Most modern horror writers look eerily normal. Perhaps that’s one of their best weapons—a disarming countenance that makes them appear more like a member of the local PTA and hides the twisted slant on everyday life. Daniel Kraus is no different. The 36-year-old author’s boyish face rests below a receded widow’s peak, and gives little hint to his macabre sensibility.
The idea for his second book, “Rotters,” came to him in a moment when he was more or less running for his life. While working as a videographer at an NBC affiliate in North Carolina, he was fleeing a hurricane in the station’s news van when he caught a glimpse through the window of a flooded cemetery.

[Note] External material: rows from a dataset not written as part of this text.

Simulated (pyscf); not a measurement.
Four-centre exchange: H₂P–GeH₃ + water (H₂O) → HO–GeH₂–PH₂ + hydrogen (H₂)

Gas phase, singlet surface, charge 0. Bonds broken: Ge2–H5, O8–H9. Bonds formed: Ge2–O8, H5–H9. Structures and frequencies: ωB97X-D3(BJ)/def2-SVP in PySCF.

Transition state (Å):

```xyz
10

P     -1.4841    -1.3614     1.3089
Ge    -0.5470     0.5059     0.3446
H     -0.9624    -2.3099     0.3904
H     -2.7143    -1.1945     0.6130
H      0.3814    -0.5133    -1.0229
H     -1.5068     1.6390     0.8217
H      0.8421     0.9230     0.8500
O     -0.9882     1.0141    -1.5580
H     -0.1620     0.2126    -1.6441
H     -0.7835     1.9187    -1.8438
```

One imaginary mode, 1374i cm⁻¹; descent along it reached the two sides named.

“The torrential rains had made it into a swamp almost,” he says. “And I had this flash of an image of a bunch of guys battling through the mud, trying to get to something that had maybe been loosened by the rain. I thought wow, that’s kind of an exciting, sort of gothic image. And that sort of stuck in my mind for ten years.”
“Rotters” was released by Random House in April, and has already been praised by horror heavyweights like Guillermo del Toro, the director of “Pan’s Labyrinth” and “The Devil’s Backbone,” and famed young-adult writer R.L. Stine. It’s the story of a Chicago teen sent to live in rural Iowa with his absentee father, and is somehow pulled into grave robbing. These are the types of ideas that flow through Kraus’ head on a daily basis, finding the beauty and the horror in the mundane and seemingly trivial. A transplant from Iowa himself, Kraus grew up loving horror. He’d stay up late to watch “The Twilight Zone” with his mother and pen volumes of horror stories in notebooks, having always found something thrilling in the grotesque. From a young age he dreamed of becoming a novelist, but in the decade after that moment at the cemetery a fledgling filmmaking career was getting in the way.
While studying at the University of Iowa, Kraus says he became enamored with the idea of making a career out of filmmaking. It was nothing new to him: he’d shot film shorts with friends throughout high school. But in Iowa, feature filmmaking seemed like “the un-pull-offable.” So after taking the job in North Carolina in 1997, he began documenting Sheriff Ronald Hewett as he policed Brunswick County—a subject he was certain no one would care about. He’d gathered hours of footage and interviews, with no real sense of how to structure any semblance of a story. It was in a moment of pure boredom that he found his style.
It was a murder scene. A dead body lay half out of a car a few hundred yards beyond a perimeter of yellow police tape. He’d shot hours of b-roll. “At that point it was mostly just men sitting around smoking,” he says. He’d exhausted all possibilities zooming in on the body, but still needed to remain on scene for the moment the body was actually brought out. Searching for a way to pass time, he simply began focusing on textures, sounds and colors.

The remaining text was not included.